Charismatic Leadership and Social Change
In Pakistan’s The News – International, former principal of Gordon College of Rawalpindi, Prof Khwaja Masud wrote a piece on charismatic leadership and social change. Here are some of his observations:
The problem of leadership appears most urgently at defining moments of history. A sharp crisis in social, economic and political affairs, when something must be done and done quickly, naturally intensifies interest in the role of a leader in history making.

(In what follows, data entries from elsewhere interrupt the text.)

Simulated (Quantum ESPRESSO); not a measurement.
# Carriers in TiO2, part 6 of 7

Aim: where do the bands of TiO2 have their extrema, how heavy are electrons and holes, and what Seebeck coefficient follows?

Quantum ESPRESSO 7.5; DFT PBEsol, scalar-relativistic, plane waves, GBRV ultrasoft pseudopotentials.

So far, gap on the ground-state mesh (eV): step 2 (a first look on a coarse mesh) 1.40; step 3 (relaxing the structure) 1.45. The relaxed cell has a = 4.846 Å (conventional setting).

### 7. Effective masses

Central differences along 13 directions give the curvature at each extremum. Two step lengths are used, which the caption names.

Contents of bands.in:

The society-shattering deed is possible only when the society is ripe for it. In the biblical phrase, things happen in the fullness of time. Delivery may be forced, but the child must be ready to enter the world. The leader acts only as a midwife who brings forth what is already mothered by the spirit of the age, or as the Germans say ‘zeitgeist’. We cannot sit back and wait for the event to happen. This is where commitment comes in. These who stand and wait are either cowards or traitors to the cause.
Apart from the qualities enumerated by Iqbal— lofty vision, mellifluous discourse and a passionate heart—the leader must possess charisma. [W]hen a social order nears bankruptcy, there is actually felt a desire among the people for a charismatic leader who may symbolize their deeply felt needs and aspirations. The charismatic leader is born in a climate of uncertainty and unpredictability. He moves in to bridge the gap between the discredited past and uncertain future. When the two ages overlap, one dying and the other refusing to be born, the historic need for charismatic leader arises, who has his hand on the pulse of time, and, who, above all, is closely attached to the common people. He is fired by the passion, inspired by the vision and totally committed to extricate the distraught people from the agony of uncertainty so as to lead them to safe haven.
Tolstoy has correctly pinpointed the source of power of a charismatic leader. He says: “The power of a great leader lies neither in the physical nor moral qualities of him who possesses it. Power is the collective will of the people transferred by expressed or tacit consent to their chosen leader.”
The objective conditions may be ripe for the radical transformation of a society, but without a leader who can command the respect and love of the masses, the historic opportunity may be lost.
As former US president Woodrow Wilson once said: “When I look back on the process of history, I see this writing over every page that the nations are renewed from the bottom, not from the top, that the genius who springs from the ranks of the unknown men is the genius who renews the youth and energy of the people. The utility, the vitality and the fruitage of life does not come from the top to the bottom, it comes like the natural growth of a great tree from the soil, up through the trunk into the branches to the foliage and the fruit. The great struggling unknown masses that are the base of everything are the dynamic force that is lifting the levels of history. A nation is as great and only as great as her rank and file.”
It is the dialectical relation between the charismatic leader and the struggling masses that makes history.